Michael Snyder, Contributor
The United States is not the only one with massive economic problems right now. The truth is that just about wherever you look around the globe things are getting even worse. China is experiencing a substantial economic slowdown, and Japan has resorted to yet another round of money printing in an effort to keep the Japanese economy moving. Unemployment in Europe continues to get even worse, and the riots this week in Spain and in Greece have been absolutely frightening at times.
In the United States there are a whole host of signs that another recession is approaching, and the number of American CEOs that say that they plan to eliminate jobs in the coming months is rapidly rising. The world economy is more interconnected today than ever before, and that means that we are all in this together. Just remember what happened back in 2008 and 2009. The economic pain that started on Wall Street was felt in every corner of the planet. So anyone that believes that the United States (or any other major nation for that matter) is going to escape the next wave of the economic crisis is simply not being realistic.

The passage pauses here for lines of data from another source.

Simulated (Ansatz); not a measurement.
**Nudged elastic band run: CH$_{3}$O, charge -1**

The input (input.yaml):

Why do you think central banks all over the world are in “panic mode” right now? They are firing all of their ammunition and printing money like there is no tomorrow in an attempt to keep the system together. Unfortunately, it is not going to work.
If the powers that be had an “easy button” that would quickly fix everything, they would have pressed it by now. But despite all of their efforts things continue to unravel. If you want to get an idea of where we are headed, just look at what is already happening in Europe. Unemployment has risen above 24 percent in Greece and above 25 percent in Spain.
Those two nations are on the “bleeding edge” of the next wave of economic problems. Unemployment is rising almost everywhere else in Europe as well, and things are eventually going to get really bad in Asia and in North America too.
So hold on to your seat belts – it is going to be a bumpy ride.
The following are 14 signs from around the globe that the world economy is getting weaker….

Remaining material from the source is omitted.